Make your job work for you
Pregnant and working? Thinking of returning to your job after your baby is born? Or finding that facing the office is harder and harder now that you have a child to look after? Here are some ideas to help you banish those back-to-work blues.
I'm a working mum, and I have been from the moment I found out I was pregnant with my daughter. Because, contrary to popular opinion, the unique challenges faced by working mothers begin with the inevitable nausea that comes upon you, quite without warning, in the middle of an important meeting when you're nine weeks pregnant and haven't told anyone in the office yet. All at once, your mind is overwhelmed by questions: "Should I tell? Have they noticed how pale I am and how I can't stand the smell of the lunchroom fridge any more? How much longer can I get away with avoiding afterwork drinks on Friday? Can I hold out until 12 weeks? If I 'fess up now, will people think I'm not pulling my weight?"
That was me, a little over four years ago. I blurted the truth out to my boss one afternoon when she'd just pulled me into he boardroom to talk to me about something totally unrelated. I hadn't planned on announcing it to her that way - I hadn't actually figured out how to announce my pregnancy at all. I was the sixth woman caught up in a wave of pregnancies that had swept our office during the preceding few months, and instead of being excited about my baby news, I dreaded the "Don't drink the water!" jokes and the ignominy of being Last in Line.
At the time, I had no idea that a few years later, I'd be making a living as a working mum out of writing about being a working mum. Because, let's face it, the term "working mum" is almost redundant. What mother doesn't work? We all work, all day long, but for mums who work at a paying job, whether inside the home or out, the struggle to achieve balance between work and home is fraught with complications and difficulties.

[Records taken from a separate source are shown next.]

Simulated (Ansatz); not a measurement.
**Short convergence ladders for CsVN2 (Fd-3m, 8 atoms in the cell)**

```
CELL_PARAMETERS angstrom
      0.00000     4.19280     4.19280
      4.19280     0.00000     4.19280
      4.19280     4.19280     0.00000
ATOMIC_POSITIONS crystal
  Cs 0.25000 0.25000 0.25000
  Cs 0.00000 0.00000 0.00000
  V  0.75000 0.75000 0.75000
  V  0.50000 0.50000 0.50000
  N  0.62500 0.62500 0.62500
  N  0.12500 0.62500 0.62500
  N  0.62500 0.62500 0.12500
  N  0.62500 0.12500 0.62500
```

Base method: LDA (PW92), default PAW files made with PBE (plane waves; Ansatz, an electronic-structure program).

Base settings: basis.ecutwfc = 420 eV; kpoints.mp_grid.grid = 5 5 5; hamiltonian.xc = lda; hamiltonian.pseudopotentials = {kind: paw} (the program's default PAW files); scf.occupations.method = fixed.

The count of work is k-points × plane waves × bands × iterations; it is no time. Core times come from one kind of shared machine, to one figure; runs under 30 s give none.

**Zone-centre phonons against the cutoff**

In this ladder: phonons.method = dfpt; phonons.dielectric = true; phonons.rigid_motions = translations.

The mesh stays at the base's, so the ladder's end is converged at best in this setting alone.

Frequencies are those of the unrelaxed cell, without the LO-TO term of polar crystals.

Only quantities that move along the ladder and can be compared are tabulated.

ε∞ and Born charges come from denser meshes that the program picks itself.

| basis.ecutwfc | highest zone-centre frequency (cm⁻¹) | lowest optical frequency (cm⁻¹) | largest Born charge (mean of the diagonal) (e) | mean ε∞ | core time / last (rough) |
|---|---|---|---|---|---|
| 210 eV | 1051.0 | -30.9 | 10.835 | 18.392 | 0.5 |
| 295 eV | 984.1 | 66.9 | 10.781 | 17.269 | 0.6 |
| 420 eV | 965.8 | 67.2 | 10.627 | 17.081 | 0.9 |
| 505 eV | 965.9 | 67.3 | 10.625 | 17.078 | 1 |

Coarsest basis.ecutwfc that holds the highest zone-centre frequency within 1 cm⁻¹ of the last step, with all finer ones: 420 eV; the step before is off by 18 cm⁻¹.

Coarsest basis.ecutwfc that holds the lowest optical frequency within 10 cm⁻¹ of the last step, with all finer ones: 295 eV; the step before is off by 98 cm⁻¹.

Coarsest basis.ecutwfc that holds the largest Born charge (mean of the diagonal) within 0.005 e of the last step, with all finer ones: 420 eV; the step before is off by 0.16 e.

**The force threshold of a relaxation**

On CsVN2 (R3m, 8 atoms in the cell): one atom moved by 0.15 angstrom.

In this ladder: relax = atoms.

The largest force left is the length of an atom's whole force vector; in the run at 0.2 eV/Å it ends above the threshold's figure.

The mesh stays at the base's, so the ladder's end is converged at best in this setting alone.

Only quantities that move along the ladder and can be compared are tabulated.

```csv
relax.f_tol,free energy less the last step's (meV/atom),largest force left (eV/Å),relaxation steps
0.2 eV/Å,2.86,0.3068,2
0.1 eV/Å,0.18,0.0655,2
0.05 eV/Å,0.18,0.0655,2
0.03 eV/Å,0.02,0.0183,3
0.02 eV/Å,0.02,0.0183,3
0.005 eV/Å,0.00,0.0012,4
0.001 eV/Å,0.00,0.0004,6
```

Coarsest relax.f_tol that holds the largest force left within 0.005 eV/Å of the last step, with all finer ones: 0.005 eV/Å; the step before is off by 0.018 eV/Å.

There's no guilt like that of a working mother. Over the past four years of being a working mum, I've learned a lot about guilt. I've also learned a lot about how to cope with those feelings that you're somehow never going to get it together or have any kind of balance between work and motherhood and life in general. Here are my best tips for coping.
Redefine your image of the deal working mother
Before I became a working mum, I would have said the ideal working mother was meticulously groomed, regularly works out at the gym, is never late to drop her baby off at childcare, has homemade dinners on the table every night, lives in a spotlessly clean house, and still has time to host a book club once a month. Basically, the exact opposite of myself.
Think about the "ideal working mum" picture you have in your head, then compare it with reality. Is that kind of perfection really something you can achieve? Is it something anybody achieves? If you can't achieve it, why are you beating yourself up over it? We need to redefine what it means to be a working mother, and the definition needs to be something realistic, achievable, and just plain "good enough". If you're always trying to accomplish the impossible, you're just going to keep feeling more and more terrible about yourself when you can't reach those crazy goals.
The key when defining what working motherhood means to you is those two words TO YOU. Everyone's idea of what it means to be a working mum is going to be different. So I can't give you some kind of universal definition. All I can say is that the definition needs to be something that works for you, in your situation.
Stop comparing yourself to a false ideal
That non-existent perfect mother might sound like somebody you know. My sub-editor Ellie bakes bread and has this cute, quirky house and these two gorgeous daughters. When I met her, I actually decided I was going to hate her, because her life seemed just a little too perfect and I was jealous I couldn't be like her. But then one day, I was over at her house working at her kitchen table, and one of her daughters came into the room screaming bloody murder. Suddenly, I realised that Ellie is just like me. She sometimes rings at 10pm to talk about work stuff because she works from home and finds it a tad bit difficult to get anything done when the children are around and screaming bloody murder. She's amazing, but she's not perfect, either.
Ellie's house is always, always clean, and every time I came home from her house, I'd look around my own messy place and wonder why I couldn't have a clean house like Ellie. Then I had another realisation - I have about six times more stuff than Ellie does. Her house is clean because she doesn't have that much stuff. She is one of those minimalist people. So there' s my choice - I can become a minimalist person and have a clean house, or I can keep all my crap and have a messy house. I'm just going to live with the mess, thank you.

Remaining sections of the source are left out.